Police have made several arrests, and a BBC journalist was detained while covering a protest in Shanghai on Sunday. He was beaten and kicked by the police during his arrest, and held for several hours before being released.
Mr Sunak told the audience of business leaders and foreign policy experts that, in the face of the protests, China had “chosen to crack down further, including by assaulting a BBC journalist”.
“We recognise China poses a systemic challenge to our values and interests, a challenge that grows more acute as it moves towards even greater authoritarianism,” he said.
He added that the “golden era” of UK-China relations was “over”, along with the “naïve idea” that more trade with the West would lead to Chinese political reform.
The phrase “golden era” is associated with closer economic ties under former prime minister David Cameron – but relations between London and Beijing have since deteriorated.
However, Mr Sunak stressed that “we cannot simply ignore China’s significance in world affairs – to global economic stability or issues like climate change”.
He added that the UK would work with allies including the US, Canada, Australia, and Japan to “manage this sharpening competition, including with diplomacy and engagement”.
“It means standing up to our competitors, not with grand rhetoric but with robust pragmatism,” he added.

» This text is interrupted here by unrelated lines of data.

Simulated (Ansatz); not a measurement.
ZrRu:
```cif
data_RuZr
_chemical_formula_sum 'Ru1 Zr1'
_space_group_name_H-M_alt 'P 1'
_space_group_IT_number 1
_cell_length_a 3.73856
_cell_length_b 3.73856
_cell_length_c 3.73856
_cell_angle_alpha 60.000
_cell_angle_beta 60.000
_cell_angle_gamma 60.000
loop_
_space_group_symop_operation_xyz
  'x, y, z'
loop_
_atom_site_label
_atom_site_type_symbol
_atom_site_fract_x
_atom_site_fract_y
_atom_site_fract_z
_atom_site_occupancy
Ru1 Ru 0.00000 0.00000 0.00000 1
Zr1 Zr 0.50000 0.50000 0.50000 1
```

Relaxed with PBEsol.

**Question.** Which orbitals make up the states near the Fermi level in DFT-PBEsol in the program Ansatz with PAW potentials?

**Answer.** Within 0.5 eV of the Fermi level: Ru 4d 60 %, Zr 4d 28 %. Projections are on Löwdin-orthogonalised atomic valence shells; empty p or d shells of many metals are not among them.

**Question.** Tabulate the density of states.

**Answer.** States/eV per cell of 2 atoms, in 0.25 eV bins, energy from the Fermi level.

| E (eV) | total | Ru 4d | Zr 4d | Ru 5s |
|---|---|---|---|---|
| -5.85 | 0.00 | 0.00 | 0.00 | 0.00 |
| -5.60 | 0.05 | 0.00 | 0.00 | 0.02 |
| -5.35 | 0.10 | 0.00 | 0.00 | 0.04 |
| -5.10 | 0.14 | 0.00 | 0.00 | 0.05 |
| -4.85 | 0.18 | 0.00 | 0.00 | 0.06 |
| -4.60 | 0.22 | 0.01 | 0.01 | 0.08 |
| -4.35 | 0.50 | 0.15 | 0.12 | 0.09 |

Mr Sunak’s predecessor Liz Truss was reportedly planning to re-categorise China as a “threat” to the UK as part of a review of its foreign policy.
In his speech, Mr Sunak echoed the phrase used in the review – that China is a “systemic challenge”. He said there would be more details of the review in the new year.
But the “robust pragmatism” line in the speech was criticised by former Tory leader Iain Duncan Smith, one of a number of backbenchers pushing for a tougher line.
Reacting to a preview of the speech, he wrote in the Daily Express that China had become a “clear and present threat to us and our allies”.
“I wonder if robust pragmatism now sounds more and more like appeasement,” he added.
Ukraine military pledge
Labour’s shadow foreign secretary David Lammy called the speech “thin as gruel”, accusing the prime minister of “flip-flopping its rhetoric on China”.
Elsewhere in his speech, Mr Sunak promised to continue support for Ukraine, adding: “We will stand with Ukraine for as long as it takes”.
He promised to “maintain or increase” British military aid to the country next year, and provide new air support to protect civilians and critical infrastructure.
Mr Sunak visited Ukrainian President Volodymyr Zelensky earlier this month, in his first visit to Kyiv since entering Downing Street.
During the visit, he announced the UK would supply Ukraine with additional anti-aircraft guns and radars, and increase the training offer to Ukraine’s armed forces.